RICHARD HALLETT

2019-01-06 15:08

Elasticsearch random sampling

Problem

Recently I needed to be able to do random sampling of query results using an Elasticsearch index. This also needed not only to return a random set of results (i.e. random order) but in addition to return the results grouped by a field.

Solution

Random samples

Returning random results, this part is easily done with Random Scoring within a Function Score Query:

{
  "query": {
    "function_score": {
        "random_score": {}
    }
  }
}

Note: Random score function can take an optional seed, but without one, it uses current timestamp (check your ES version though)

One thing to consider is that if you want to combine this with another query, then you want to put that query as part of the function score itself e.g.

{
  "query": {
    "function_score": {
        "query": {
            "bool" : {
                "must" : {
                    "term" : { "user" : "rph" }
                }
            }
        },
        "random_score": {}
    }
  }
}

Grouped random samples

In order to do a grouping, the recommended approach is to use the top_hits aggregation, this is mentioned within ES's own documentation.

{
   "query":{
      "function_score":{
         "random_score":{

         }
      }
   },
   "aggs":{
      "random_sample_groups":{
         "terms":{
            "field":"my_field_to_group_by",
            "size":10
         },
         "aggs":{
            "random_samples":{
               "top_hits":{
                  "size":1
               }
            }
         }
      }
   }
}

Here we use a terms aggregation to group by and then sub aggregate with top_hits to get the actual samples.

  • The size within the terms aggregation, is used for the max number of groups, if you don't know how many you might want to look into composite aggregations that let you paginate.
  • The top_hits size refers to the number of hits you want to retrieve, so in this example we just want 1 from each group.

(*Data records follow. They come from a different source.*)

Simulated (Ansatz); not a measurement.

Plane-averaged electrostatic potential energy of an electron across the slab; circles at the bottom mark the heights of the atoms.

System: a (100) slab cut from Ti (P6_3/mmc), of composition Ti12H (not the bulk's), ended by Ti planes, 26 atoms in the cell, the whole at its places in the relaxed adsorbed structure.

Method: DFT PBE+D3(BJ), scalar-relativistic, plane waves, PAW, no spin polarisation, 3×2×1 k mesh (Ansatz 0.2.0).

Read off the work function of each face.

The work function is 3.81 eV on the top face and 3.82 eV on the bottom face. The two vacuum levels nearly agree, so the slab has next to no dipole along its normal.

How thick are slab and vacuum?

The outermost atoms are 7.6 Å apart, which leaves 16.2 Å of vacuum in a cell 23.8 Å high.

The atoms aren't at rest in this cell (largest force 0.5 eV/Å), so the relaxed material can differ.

It is important to realise your query results are actually in the aggregation not in the main result set, so when parsing you will want to parse out the _source hits to return within your application. If you don't wish to return any results in the main query, just add a size of 0 to the main query.

Final thoughts

You can further combine as required to build up more complex random result querying, or just return subsets of information as required, but this is the basics of how to get random grouped sampling from ES.